25 March 2008

Study Indicates Likely Corruption of Louisiana Supreme Court


If a study detailed in a forthcoming Tulane Law Review article is right, judicial campaign contributions talk in Louisiana's highest court. In "The Louisiana Supreme Court in Question: An Empirical and Statistical Study of the Effect of Campaign Money on the Judicial Function," Tulane Law Professor Vernon Palmer and Loyola University economist John Levendis show a substantial statistical correlation between a party's campaign contributions and favorable treatment from three of the seven Louisiana Supreme Court jurists, including current Chief Justice Pascal F. Calogero, Jr.

The study examined cases decided between 1992 and 2006, and focused on tort/negligence and constitutional law cases where justices typically have more discretion. It showed that the individual justices on the court encountered a campaign contributor in 17% of cases heard, with some 47% of all cases heard in the court involving a donor to at least one justice's campaign committee. The pair concluded that "[s]tatistically speaking, campaign donors have a favored status among litigants appearing before the Justices."

The authors examined each justice's tendencies on the bench--for example, whether she was typically a "defendant's judge" or a "plaintiff's judge." These data were collected in order to determine whether a justice's legal philosophy might be the reason for favorable treatment received from the court. A justice's shift away from his usual voting preferences in cases involving a donor, then, would lead to the conclusion that donors are not simply supporting the justice whose judicial philosophy and tendencies most favor their cases, but rather influencing the outcome through campaign contributions. The authors recorded how each justice performed when a campaign contributor was before her, and determined how the size of the party's campaign contribution affected the likelihood of a favorable verdict. The figures indicated that Justices Calogero, Kimball, and Weimer were all more likely to render a favorable verdict to the party who was a "net contributor," i.e. made a larger donation to that justice than did the other party. For example, a defendant's odds of receiving the support of Judge Kimball were shown to increase by 30% with each $1000 campaign contribution. When Palmer and Levendis factored in the timing of the gift, the correlation became even more pronounced: a donation within the prior month correlated to more than twice the likelihood of support from Justice Kimball, for example.

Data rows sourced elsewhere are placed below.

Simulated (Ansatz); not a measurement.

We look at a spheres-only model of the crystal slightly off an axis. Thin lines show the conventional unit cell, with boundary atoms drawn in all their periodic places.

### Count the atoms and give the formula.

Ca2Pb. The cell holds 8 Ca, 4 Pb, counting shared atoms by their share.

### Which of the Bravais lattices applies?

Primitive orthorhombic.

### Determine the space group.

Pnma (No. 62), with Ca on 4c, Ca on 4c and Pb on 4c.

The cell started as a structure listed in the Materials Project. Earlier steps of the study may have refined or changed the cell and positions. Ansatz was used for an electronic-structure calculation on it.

While the authors take pains to stress that the study shows correlation and not necessarily corruption, the reaction from the justices implicated by the study has been sharp. The justices have denied any causal relationship between campaign cash and friendly treatment by the court. Justice Kimball said, "I have never in my life made one single decision based on who the plaintiffs were or who the lawyers were," and noted that she has a hired fundraising coordinator and does not personally solicit contributions or otherwise oversee her campaign's war chest.

Palmer says that the study was originally inspired by his doubts about the propriety of elected justices sitting for their donors' cases, but Levendis has pointed out in a recent presentation at an economics conference in Auburn, Alabama that mandatory recusal in such cases would not be likely to resolve the problem. If a justice were forbidden from hearing a donor's case, Levendis reasoned, litigants might then make strategic campaign contributions in order to "knock out" the jurists most likely to be hostile to their cases. Although the remedy to this troubling problem remains an open question, one can be sure that possible solutions are being weighed in the bayou state.

(Also published in the April 2008 edition of Suffolk Law's newspaper, Dicta, and at LewRockwell.com)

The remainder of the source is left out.